More than 5 million borrowers are in default, defined as 270 days without payment, the department said in a news release.
“American taxpayers will no longer be forced to serve as collateral for irresponsible student loan policies,” Education Secretary Linda McMahon said in a statement. “The Biden Administration misled borrowers: the executive branch does not have the constitutional authority to wipe debt away, nor do the loan balances simply disappear.”
The Education Department’s Office of Student Aid will restart the Treasury Offset Program, which garnishes federal and state payments, such as tax returns or Social Security benefits, to collect debts. Administrative wage garnishment, allowing federal agencies to withhold a portion of an employee’s income, is set to begin this summer.
The department urged defaulted borrowers to contact the Default Resolution Group to “make a monthly payment, enroll in an income-driven repayment plan, or sign up for loan rehabilitation.”
The announcement follows President Donald Trump’s executive order last month to begin dismantling the Education Department. Trump said the Small Business Administration will absorb the department’s $1.8 trillion student loan portfolio.
The resumption of collections coincides with limited access to affordable repayment options. Following a court order to end the Biden administration’s SAVE plan, the department removed applications for income-driven repayment plans from its website, blocking borrowers from adjusting unaffordable standard rates. The SAVE plan, launched in 2023, capped monthly payments at 5% of income and offered forgiveness after 10 years.
The department said it will share details next week about a new “enhanced” income-driven repayment process that eliminates annual income recertification.

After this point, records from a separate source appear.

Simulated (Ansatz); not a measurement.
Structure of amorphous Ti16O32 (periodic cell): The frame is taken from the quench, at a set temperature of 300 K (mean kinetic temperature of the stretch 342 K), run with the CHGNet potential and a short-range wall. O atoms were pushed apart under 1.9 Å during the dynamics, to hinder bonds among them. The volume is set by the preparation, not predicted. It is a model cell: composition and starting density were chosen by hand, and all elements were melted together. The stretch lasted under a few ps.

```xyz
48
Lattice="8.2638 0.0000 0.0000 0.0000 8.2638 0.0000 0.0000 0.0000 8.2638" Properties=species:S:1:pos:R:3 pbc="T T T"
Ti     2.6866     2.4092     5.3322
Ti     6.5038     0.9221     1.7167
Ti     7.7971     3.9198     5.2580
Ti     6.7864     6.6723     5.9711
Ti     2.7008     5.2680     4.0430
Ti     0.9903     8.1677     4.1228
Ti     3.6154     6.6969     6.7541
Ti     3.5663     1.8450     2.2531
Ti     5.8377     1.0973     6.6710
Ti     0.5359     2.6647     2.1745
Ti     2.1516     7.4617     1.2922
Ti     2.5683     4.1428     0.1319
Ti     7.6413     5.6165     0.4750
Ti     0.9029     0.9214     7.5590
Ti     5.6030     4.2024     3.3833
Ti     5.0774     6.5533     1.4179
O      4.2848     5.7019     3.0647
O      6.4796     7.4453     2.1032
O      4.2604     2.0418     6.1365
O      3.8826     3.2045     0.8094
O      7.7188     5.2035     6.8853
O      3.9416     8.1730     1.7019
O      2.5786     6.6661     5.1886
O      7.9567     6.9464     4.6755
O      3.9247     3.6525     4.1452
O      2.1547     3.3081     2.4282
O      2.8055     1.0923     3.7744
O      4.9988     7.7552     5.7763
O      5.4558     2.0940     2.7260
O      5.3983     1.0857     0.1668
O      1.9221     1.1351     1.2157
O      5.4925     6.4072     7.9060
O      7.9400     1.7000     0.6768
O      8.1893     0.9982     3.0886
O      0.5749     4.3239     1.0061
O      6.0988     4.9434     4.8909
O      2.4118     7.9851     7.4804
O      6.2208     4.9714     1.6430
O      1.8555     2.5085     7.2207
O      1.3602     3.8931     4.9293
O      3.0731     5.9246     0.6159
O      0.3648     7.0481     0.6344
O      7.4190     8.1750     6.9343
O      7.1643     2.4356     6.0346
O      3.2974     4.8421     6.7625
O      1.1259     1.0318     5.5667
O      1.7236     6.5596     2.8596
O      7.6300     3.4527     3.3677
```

The Student Borrower Protection Center criticized the Trump administration’s actions. “For five million people in default, federal law gives borrowers a way out of default and the right to make loan payments they can afford,” Executive Director Mike Pierce said in a Monday news release. “Since February, Donald Trump and Linda McMahon have blocked these borrowers’ path out of default and are now feeding them into the maw of the government debt collection machine.”